Thousands of Protesters Rallied Nationwide for Black Trans Lives This Weekend
Attendees marched in support of Black trans lives in Brooklyn, Los Angeles, and Chicago this weekend.
Thousands of protesters gathered outside of Brooklyn Museum and on the Eastern Parkway on Sunday in support of Black trans lives on Sunday.
Additional marches took place nationwide in Los Angeles and Chicago. According to NBC, the rally in Brooklyn began at about 1 p.m. in front of the museum and activists emphasized why human rights must also be a part of Black trans lives in speeches. Two hours after the start of the gathering, protesters started marching north. The march was led by event organizers and Black trans women were reportedly in the front.
Numerous organizations including The Marsha P. Johnson Institute, The Okra Project and Black Trans Femmes in the Arts co-organized Sunday’s rally and the march. Though there’s not an official count of the attendees, the estimate is in the thousands.
Speakers included former Out executive editor and activist Raquel Willis, the Okra Project founder, Ianne Fields Stewart, Ceyenne Doroshow, the founder and executive director of Gays and Lesbians Living In a Transgender Society. The sister of Layleen Polanco, Melania Brown also spoke at the rally, reports Out. Polanco, a trans woman, died in June 2019 after suffering from an epileptic seizure while in solitary confinement at Rikers Island jail.
In the wake of the deaths of African Americans at the hands of police, the nationwide protests urge the public to pay attention to the violence inflicted upon the Black trans community. Last week two Black trans women were killed in Ohio and Pennsylvania. At the moment, their deaths are being investigated as homicides. According to the Human Rights Campaign, 91 percent of the reported murders of trans and gender non-conforming people in 2019 were Black women, 81 percent were under the age of 30. The "violence against the trans community often goes unreported or misreported," per CNN.
Dominique "Rem'mie" Fells' body was found Monday in the Schuylkill River in southwest Philadelphia, reports NBC Philadelphia. She was bruised and both of her legs were severed according to police.

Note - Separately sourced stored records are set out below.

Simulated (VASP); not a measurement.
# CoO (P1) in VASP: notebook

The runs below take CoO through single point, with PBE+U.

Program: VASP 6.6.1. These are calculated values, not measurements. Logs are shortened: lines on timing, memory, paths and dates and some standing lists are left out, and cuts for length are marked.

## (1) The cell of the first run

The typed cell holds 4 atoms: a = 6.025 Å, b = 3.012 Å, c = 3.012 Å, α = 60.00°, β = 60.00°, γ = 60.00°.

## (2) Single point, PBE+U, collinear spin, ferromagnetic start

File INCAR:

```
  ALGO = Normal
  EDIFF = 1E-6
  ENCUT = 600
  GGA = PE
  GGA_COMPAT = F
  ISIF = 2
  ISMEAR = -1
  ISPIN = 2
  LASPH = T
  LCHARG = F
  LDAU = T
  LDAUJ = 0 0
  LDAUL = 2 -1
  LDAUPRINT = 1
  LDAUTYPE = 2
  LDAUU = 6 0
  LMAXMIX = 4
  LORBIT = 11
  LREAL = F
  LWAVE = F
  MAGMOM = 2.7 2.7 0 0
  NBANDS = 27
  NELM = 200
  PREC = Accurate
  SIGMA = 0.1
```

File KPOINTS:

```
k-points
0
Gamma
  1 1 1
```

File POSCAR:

Philadelphia's LGBT Office of Affairs released the following statement on Fells' death:
"We are reminded with this, and countless other painful losses — especially within our transgender communities — that there is much left to do until we achieve full equality, respect, and support for us all."
A day after Fell's body was found, Riah Milton, 25, was allegedly shot to death in Liberty Township, Ohio. An NBC report notes Milton was a Black trans woman from Cincinnati who was reportedly lured to the township in an attempt to rob her. At the moment, a 14-year-old girl and an 18-year-old man have been arrested and charged in Milton's death.